B en and Winifred Nicholson were married in 1920 and immediately set off on their honeymoon touring Italian cities and lapping up the influence of Italian Primitives such as Piero della Francesca, beginning what was to remain a life long love affair with the continent.
They were lucky enough to settle on the slopes of Monte Bré overlooking Lake Lugano where Winifred’s father bought the Villa Capriccio. Nicholson later recalled how ‘each day was a miracle of sunlight, each evening a wonder of stars’.
Here they painted the villa interior white and Ben fashioned a studio from one of the small rooms. They spent each winter there until 1924, walking and painting, and Ben produced one of his earliest masterpieces – 1921-3 (Cortivallo, Lugano) now in the Tate Collection, London – which reveals the strong influence of cubism on his work of the period. This early experience of the Italian lakes stayed with him and following the Second World War, and the resultant restrictions for travel, he began an ongoing series of works referencing visits to Tuscany, Lazio and Umbria.
Although he was clearly inspired by the monumental Italian architecture and the surrounding landscape, it is significant in light of his avant-garde achievements that one of his favourite subjects remained the traditional genre subject of the still life. Feb 15 - 49 (Siena) focuses directly on the table top objects themselves; the goblet, glass and mug each delineated in Nicholson's trademark style and framed in the distance by the elegant silhouette of the Tuscan Hills.

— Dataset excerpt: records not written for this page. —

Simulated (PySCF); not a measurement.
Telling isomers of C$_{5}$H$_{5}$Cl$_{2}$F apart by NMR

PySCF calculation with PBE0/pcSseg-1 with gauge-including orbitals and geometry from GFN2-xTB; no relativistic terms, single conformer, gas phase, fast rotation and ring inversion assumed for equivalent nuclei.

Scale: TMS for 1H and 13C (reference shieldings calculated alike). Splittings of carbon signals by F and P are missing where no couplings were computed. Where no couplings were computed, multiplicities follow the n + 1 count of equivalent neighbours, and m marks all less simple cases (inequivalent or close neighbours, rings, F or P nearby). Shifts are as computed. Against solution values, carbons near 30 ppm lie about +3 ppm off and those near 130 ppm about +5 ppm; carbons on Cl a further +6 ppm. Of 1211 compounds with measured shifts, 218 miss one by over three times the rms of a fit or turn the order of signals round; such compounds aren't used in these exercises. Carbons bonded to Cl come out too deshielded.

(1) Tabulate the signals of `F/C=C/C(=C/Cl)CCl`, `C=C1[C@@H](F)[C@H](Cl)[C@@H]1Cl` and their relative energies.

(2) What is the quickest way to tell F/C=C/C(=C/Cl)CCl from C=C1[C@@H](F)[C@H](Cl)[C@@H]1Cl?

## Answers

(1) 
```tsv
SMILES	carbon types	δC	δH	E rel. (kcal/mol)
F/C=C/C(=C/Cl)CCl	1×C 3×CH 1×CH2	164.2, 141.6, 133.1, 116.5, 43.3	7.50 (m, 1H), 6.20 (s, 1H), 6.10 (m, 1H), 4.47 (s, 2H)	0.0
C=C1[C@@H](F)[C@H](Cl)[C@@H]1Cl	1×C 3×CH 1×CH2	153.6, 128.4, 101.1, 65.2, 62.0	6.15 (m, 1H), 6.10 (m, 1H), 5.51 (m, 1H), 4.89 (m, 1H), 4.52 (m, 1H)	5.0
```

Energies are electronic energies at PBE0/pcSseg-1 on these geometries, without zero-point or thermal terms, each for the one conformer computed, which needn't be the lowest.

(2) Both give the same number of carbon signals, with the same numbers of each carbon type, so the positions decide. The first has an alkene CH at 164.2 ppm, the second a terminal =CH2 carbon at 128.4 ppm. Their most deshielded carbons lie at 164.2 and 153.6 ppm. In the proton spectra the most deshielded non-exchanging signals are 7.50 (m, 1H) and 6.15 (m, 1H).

"I have favourite places – Mycenae and Pisa, and Siena, for instance – and I feel that in a previous life I must have laid two or three of the stones in Siena Cathedral."
Nicholson had been interested in still life from an early stage in his career and later recalled that 'of course I owe a lot to my father – especially to his poetic idea and to his still life theme. That didn't come from Cubism...but from my father'. Although painted in 1949, Feb 15 - 49 (Siena) is highly reminiscent of Nicholson's style that he developed in the 1920s when they had experienced the French avant-garde first hand; to-ing and fro-ing between the Villa Capriccio in Winter and London and Cumberland during the summer took them through Paris during the vital years of the Kahnweiler sales when they would have witnessed major cubist masterpieces first hand.
The interlocking shapes and stylised lines of the central still life in Feb 15 - 49 (Siena) clearly allude to cubist influences and more specifically to Picasso and Braque's Synthetic Cubism that they developed together in the first decade of the 20th Century.
The first owners of the present work were the magazine publisher Sir Edward and his wife Lady Hulton. Following in the footsteps of his father who had founded several Manchester newspapers and once owned the London Evening Standard, Sir Edward founded the Hulton Press in 1937. He published several weekly magazines including Farmer's Weekly, Eagle, Girl and the pocket-sized Lillput magazine though his most famous title was Picture Post, founded in 1938. Picture Post had pioneered photojournalism in Britain and was bought by millions during World War II.
Appearing in public for the first time in over a decade Feb 15 – 49 (Siena) showcases Nicholson’s unrivalled understand and interpretation of the still life genre, and will feature as a highlight of Sotheby’s 19th November Evening Sale of Modern & Post-War British Art.